Show that preimage is an embedded surface

Question

I have given a function $$f:\mathbb{R}^4 \to \mathbb{R}^3: (x,y,z,u) \mapsto (xz-y^2, yu-z^2,xu-yz)$$ and I want to show that $f^{-1}(0)\setminus\{0\}$ is an embedded surface. If it would be an embedded curve I could verify that $f$ is an submersion to get a 1-dim submanifold. But I don't know how to show that this is an embedded surface.

Answer 1

I saw this problem from Amann's Analysis II, page 257.

Note that $$\begin{aligned} y^2&=xz\\ z^2&=yu\\ yz&=xu. \end{aligned}$$ If $yz\neq 0$, then $$\begin{aligned} y^2\cdot yz=xz\cdot xu&\implies y=x^{2/3}\cdot u^{1/3}\\ z^2\cdot yz=yu\cdot xu&\implies z=x^{1/3}\cdot u^{2/3}. \end{aligned}$$ In the case $yz=0$, then it is easy to see that $xu=0$ and $y=0=z$, where the above relations also hold.

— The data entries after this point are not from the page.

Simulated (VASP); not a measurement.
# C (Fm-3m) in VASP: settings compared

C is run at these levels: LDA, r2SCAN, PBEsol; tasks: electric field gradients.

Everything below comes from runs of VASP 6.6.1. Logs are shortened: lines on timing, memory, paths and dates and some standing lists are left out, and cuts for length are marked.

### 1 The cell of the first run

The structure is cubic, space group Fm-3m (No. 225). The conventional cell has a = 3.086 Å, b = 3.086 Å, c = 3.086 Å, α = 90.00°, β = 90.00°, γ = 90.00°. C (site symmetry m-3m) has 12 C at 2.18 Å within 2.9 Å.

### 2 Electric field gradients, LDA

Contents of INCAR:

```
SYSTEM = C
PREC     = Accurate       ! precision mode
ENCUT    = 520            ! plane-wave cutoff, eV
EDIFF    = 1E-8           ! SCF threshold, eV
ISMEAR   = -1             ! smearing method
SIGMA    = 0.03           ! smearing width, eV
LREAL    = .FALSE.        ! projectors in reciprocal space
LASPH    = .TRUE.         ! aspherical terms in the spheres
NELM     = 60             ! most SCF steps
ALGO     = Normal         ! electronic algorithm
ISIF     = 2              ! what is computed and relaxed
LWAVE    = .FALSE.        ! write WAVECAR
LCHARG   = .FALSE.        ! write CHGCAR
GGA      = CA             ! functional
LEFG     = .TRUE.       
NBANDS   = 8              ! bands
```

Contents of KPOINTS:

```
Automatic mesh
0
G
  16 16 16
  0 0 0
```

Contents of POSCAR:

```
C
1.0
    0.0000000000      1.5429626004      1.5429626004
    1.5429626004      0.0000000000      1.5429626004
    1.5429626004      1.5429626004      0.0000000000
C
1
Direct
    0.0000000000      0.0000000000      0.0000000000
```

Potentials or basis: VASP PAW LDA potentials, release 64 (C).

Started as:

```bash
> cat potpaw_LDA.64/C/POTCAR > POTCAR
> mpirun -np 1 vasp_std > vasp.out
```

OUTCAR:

Let $(a,b)=(x^{1/3},u^{1/3})$ and $$g:(a,b)\mapsto (a^3,a^2b,ab^2,b^3).$$ It is clear that $g$ is a homeomorphism. And $$\partial g=\begin{pmatrix} 3a^2& 0\\ 2ab&a^2\\ b^2&2ab\\ 0&3b^2 \end{pmatrix}$$ and $g$ is an embedding when $(a,b)\neq (0,0)$.

It follows that $g(\mathbb R^2\setminus \{(0,0)\})=f^{-1}(0)\setminus \{0\}$ is a embedded curve.